Some operations are structural rather than numerical. Before differentiation, they are lowered to pure tensor operations:

• Dict access: (get params :W) becomes GetTupleElement(params, [0]) with a static index
• Iteration: (reduce f init items) is unrolled to a chain of let-bindings when the number of items is known at compile time

After lowering, the expression contains only tensor operations that the reverse-mode pass can differentiate.

Compilation Pipeline

When you call a function, the compiler transforms it through several intermediate representations:

Source (.shf)
    |
 [Parse]        ->  SheafValue AST
    |
 [Compile]      ->  CompiledExpr IR (macros expanded, symbols resolved)
    |
 [Codegen]      ->  StableHLO MLIR (typed, shape-inferred)
    |
 [iree-compile] ->  VMFB bytecode (fused kernels, memory planned)
    |
 [IREE Runtime] ->  CUDA / Metal / Vulkan / CPU execution

JIT Compilation

Functions are compiled transparently on first call. The runtime detects when a function lacks compiled code and triggers compilation automatically:

1. Type inference - examines runtime arguments to determine tensor shapes
2. Dict lowering - converts dict parameters to tuples with stable field ordering
3. Inlining - expands calls to user-defined functions into the caller's body
4. Codegen - generates StableHLO MLIR from the inlined expression
5. Compilation - invokes iree-compile with the appropriate backend flags
6. Caching - stores the resulting VMFB by content hash

Subsequent calls with the same argument shapes dispatch directly to the cached VMFB. If the source code changes, the content hash changes, and the function is recompiled automatically.

Backend Selection

Sheaf selects the compilation backend based on available hardware:

Platform	Primary Backend	Fallback
Linux	CUDA	Vulkan, CPU
macOS	Metal	CPU
Other	CPU	-

You can override this with the --device flag:

sheaf model.shf --device cuda     # Force CUDA backend
sheaf model.shf --device metal    # Force Metal backend

Cache Layout

Compiled artifacts are cached in the __sheaf__ directory alongside your source files:

__sheaf__/
  manifest.json           # Maps function names to content hashes
  forward.cuda.vmfb       # Compiled forward pass (CUDA backend)
  loss-vag.cuda.vmfb      # Compiled value-and-gradient closure

The manifest tracks content hashes to detect staleness. Delete the __sheaf__ directory to force recompilation.

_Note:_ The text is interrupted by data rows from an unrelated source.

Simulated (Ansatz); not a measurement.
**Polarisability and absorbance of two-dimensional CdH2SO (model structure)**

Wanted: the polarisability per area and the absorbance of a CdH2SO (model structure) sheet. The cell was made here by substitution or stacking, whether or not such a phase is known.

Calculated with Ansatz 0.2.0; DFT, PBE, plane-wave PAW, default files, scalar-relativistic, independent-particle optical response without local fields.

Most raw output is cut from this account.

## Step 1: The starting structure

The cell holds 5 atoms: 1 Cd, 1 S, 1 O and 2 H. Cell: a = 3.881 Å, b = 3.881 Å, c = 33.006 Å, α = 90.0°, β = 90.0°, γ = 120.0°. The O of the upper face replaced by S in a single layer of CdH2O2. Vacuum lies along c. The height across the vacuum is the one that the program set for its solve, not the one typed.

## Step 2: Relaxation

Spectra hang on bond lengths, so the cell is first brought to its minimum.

A model can be distributed as .shf source files alongside its __sheaf__/ cache. The recipient runs training or inference with the Sheaf binary alone; the JIT compiler toolchain is only needed if the source changes. This makes on-device deployment a file copy.

StableHLO Code Generation

The code generator translates the internal IR to StableHLO MLIR. A Sheaf function:

(defn forward [params x]
  (+ (@ x (get params :W)) (get params :b)))

produces typed MLIR with explicit broadcasting and flattened dict arguments:

func.func @forward(%arg0: tensor<768x768xf32>,   // params[:W]
                   %arg1: tensor<768xf32>,       // params[:b]
                   %arg2: tensor<4x768xf32>)     // x
    -> tensor<4x768xf32> {
  %0 = stablehlo.dot_general %arg2, %arg0,
       contracting_dims = [1] x [0]
       : (tensor<4x768xf32>, tensor<768x768xf32>) -> tensor<4x768xf32>
  %1 = stablehlo.broadcast_in_dim %arg1, dims = [1]
       : (tensor<768xf32>) -> tensor<4x768xf32>
  %2 = stablehlo.add %0, %1 : tensor<4x768xf32>
  return %2 : tensor<4x768xf32>
}

Scalar values and dict fields known at compile time are propagated through the expression. Shape-dependent operations like reshape and slice require static dimensions. If a value cannot be resolved at compile time, compilation fails with an explicit error.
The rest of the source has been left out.